As I grew older and went to school, my world expanded a little, and I met other children. I was the only Jewish child in my neighborhood. There was one other Jewish girl in my school. She was fat and ugly, and I hated her for being the only other Jewish child my age that I had ever seen. I wanted no connection with her.
On the street we were occasionally called ugly names because we were Jewish. I knew that my grandparents, along with other family and friends, were put to death in terrible ways because they were Jews. I don’t, however, remember feeling unworthy because I was Jewish. I just knew that evil people were persecuting us and we were escapees.
My mother somehow managed to get through World War II with any bitterness, even though she knew that her family and friends were dying in concentration camps. I will never understand how she did that. Her parents burned in the ovens at Auschwitz. She was extremely sad, but she was not vengeful or hateful. At least, she transmitted none of those feelings to me. The bitterness I have about the Holocaust I have accumulated as an adult. The older I get, and the more I learn about what took place, the more I realize the horror and inhumanity of that period in our history.
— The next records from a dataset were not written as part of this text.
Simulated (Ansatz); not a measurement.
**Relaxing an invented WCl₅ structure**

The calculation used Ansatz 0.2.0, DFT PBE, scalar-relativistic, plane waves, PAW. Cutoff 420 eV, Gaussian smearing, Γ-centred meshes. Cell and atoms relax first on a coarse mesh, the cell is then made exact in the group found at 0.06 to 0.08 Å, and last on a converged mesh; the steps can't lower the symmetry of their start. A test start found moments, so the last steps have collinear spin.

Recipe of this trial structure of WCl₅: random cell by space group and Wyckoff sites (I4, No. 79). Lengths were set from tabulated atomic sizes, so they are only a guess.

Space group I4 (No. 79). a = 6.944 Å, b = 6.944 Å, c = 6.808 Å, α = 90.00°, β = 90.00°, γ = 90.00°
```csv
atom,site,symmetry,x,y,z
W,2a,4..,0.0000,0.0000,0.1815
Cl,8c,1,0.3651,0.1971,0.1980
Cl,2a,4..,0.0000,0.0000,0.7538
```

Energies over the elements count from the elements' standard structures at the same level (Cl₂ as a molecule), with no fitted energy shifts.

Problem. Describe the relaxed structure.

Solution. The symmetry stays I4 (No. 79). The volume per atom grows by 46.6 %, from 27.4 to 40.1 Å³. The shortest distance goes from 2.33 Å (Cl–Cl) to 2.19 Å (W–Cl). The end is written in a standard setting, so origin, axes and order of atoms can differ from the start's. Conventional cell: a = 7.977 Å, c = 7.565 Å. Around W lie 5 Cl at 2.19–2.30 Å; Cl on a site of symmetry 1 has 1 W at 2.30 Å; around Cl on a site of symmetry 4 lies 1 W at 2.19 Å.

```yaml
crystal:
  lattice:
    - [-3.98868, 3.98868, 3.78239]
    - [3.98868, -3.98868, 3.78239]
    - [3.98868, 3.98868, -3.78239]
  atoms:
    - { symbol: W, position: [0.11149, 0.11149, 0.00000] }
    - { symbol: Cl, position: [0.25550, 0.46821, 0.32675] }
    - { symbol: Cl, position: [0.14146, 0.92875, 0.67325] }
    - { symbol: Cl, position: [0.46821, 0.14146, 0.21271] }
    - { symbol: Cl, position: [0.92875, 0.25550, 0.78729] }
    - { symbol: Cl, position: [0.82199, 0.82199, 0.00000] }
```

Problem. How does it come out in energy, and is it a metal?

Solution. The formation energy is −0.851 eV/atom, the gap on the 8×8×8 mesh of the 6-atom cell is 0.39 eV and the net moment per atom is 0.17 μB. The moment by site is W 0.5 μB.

In 1946, after the war had ended, we were able to leave South America to come to the Promised Land . . . America. My mother’s brothers had been fortunate to be freed from the concentration camp in 1939, thanks to a letter written to the Nazis by Justice Louis Brandeis. Brandeis was my mother’s maiden name, and a letter miraculously reached Justice Brandeis. The letter stated that he may be a relative, and it touched him enough to arrange for their release and passage to the United States. They had a delicatessen in Richmond, Virginia, and they sponsored the seven of us to come to the USA.
I was eight and a half years old. It took us three and a half days of flying to reach the Miami. We arrived at one o’clock in the morning and waited till eight a.m. for our train to Richmond. It was July—wintertime in Uruguay—and we were steaming in our winter clothes and feeling very lost. The twenty-four hour train ride was grueling, since this was pre-air-conditioned-trains era, and it took twenty-four hours to get to Richmond from Miami. Due to a mistake in our telegram wording, there was no one meeting us at the train station in Richmond. It was bewildering. I was hot and scared and, the United States did not seem like a very hospitable country to me.
Gradually, each of us managed to adjust in our own way. This brings to mind some thoughts about growing and adjusting. We could learn a lot from watching trees grow. If a tree, in any stage of its growth, comes to an obstacle, it does not stop growing. It grows around the obstacle. Sometimes a tree is planted too close to a building, and it cannot grow freely on that side, but the other side will still flourish. It can still grow tall and may grow in height above the building and spill out over its roof. It usually creates an interesting appearance, and it may even provide shelter for the building, even as the building may have sheltered the young tree. Just because we meet an obstacle does not mean that we must stop growing. We can grow around it and above it. We can expand in the directions that are open to us.
It is also interesting to note how quickly we are able to make adjustments and adapt to situations. I recently had a back molar that gave me a whopping toothache. I experienced a great deal of pain each time something hot or cold touched the tooth. After a few days, I noticed that I had not felt any pain in that tooth for a while. I had been eating hot and cold food without any discomfort. I noticed that I had altered how I was chewing in order to avoid that tooth, and I thought it had healed. I decided to test my recovery. I put some cold water in my mouth and slowly, deliberately, let it flow to the affected molar. It hurt! That tooth was as sensitive as ever, but I had so deftly maneuvered air, liquids, and food around it that I had not set off the pain. I had learned to adjust so well that I did not even know the sensitivity was still there.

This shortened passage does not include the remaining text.